Fascinating article by scholar Lisa Jardine on the use of commissioned tapesty and other artwork to proclaim the power, influence and cultivation of their owners on the international stage in the sixteenth century. An excerpt:
As part of the preparations for an unprovoked military attack on Muslim forces in North Africa in 1535, the Hapsburg Emperor Charles V hired the same Pieter Coeck van Aelst and the artist Jan Cornelisz Vermeyen from Haarlem in the Netherlands to travel with his military retinue and record the progress of the campaign for propaganda purposes. By late July the Imperial forces had conquered Tunis. The campaign was - as Charles V had hoped - a surprise victory over the increasingly invulnerable Muslim forces, and a blow to the international prestige of the French king, Francis I, who had declined to be drawn into a North African war.

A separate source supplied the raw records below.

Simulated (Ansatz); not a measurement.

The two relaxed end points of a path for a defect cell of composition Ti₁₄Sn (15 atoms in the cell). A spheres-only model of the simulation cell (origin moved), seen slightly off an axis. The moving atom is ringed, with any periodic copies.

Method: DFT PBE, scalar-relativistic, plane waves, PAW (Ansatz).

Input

On Charles V's return, no expense was spared in creating a magnificent tapestry series, The Conquest of Tunis, based on Coeck's and Vermeyen's eye-witness drawings, and a room in the imperial palace at Toledo was constructed to house the twelve panels of the series. Thereafter they often travelled with the Emperor - carefully rolled, and stacked on purpose-built wagons - to be unfurled on the occasion of a state visit, to remind those attending an Imperial gathering of the awesome power of the Habsburgs.
The article includes photographs of the Acts of the Apostles tapestries designed by Raphael and executed by the same Pieter Coeck van Aelst, presently on display at the Victoria and Albert Museum in London.